Challenger Ltd (ASX: CGF) is one of my favourite shares out of all of my holdings.
A financial management company might not seem like a market-beater when there are so many others on the market like AMP Limited (ASX: AMP), BT Investment Management Ltd (ASX: BTT) and Macquarie Group Ltd (ASX: MQG).
I think the key to Challenger's success is its dominant position in the annuity space. By being the leader in annuities I think the following reasons make it a really good investment:
Growth of the superannuation pool
Australia has one of the world's most envied pension systems. People may have a few complaints about how it's set up or recent changes, but overall it's a big positive for Australia.
Having a system where 9.5% of wage earnings are put towards retirement is a good thing for the individual and other stakeholders.
According to Deloitte it's estimated that Australia's total superannuation assets will reach more than $4 trillion by 2027 and $10 trillion by 2037.

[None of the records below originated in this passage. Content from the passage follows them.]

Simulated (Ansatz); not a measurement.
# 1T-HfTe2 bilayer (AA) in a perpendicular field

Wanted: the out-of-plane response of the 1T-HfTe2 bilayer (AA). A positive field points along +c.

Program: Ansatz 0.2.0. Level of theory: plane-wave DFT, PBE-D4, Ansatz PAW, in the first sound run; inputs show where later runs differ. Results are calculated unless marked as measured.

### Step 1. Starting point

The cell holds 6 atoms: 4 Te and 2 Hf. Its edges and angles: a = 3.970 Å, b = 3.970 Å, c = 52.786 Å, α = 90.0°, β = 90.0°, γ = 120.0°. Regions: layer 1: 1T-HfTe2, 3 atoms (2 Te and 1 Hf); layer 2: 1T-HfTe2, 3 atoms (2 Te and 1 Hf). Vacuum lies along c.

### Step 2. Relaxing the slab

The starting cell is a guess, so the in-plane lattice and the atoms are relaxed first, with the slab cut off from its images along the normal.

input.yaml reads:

Challenger benefits from this growth when the individual reaches retirement and then they want to turn their capital into a guaranteed source of income.
Ageing population
The age bracket that uses Challenger's services the most are people reaching retirement age. The best definition of this would be people who are aged 65 and over.
The projections are for the number of over-65s to increase by 75% over the next two decades. The baby boomer cohort retiring will be a big boost to Challenger over the coming years.
Japanese growth
Challenger has recently linked up with MS&AD Insurance Group in Japan to provide 20-year fixed-rate annuities.
This isn't Challenger's main focus, but it could be a good part of earnings over the coming years because of how large the Japanese market is. Japan has very low interest rates, so Australia seems attractive in comparison.
Foolish takeaway
Challenger is currently trading at 20x FY18's estimated earnings with a grossed-up dividend yield of 3.68%.
I think Challenger is a very good long-term buy at the current price and I'm looking to buy more if the price dips below $11 again.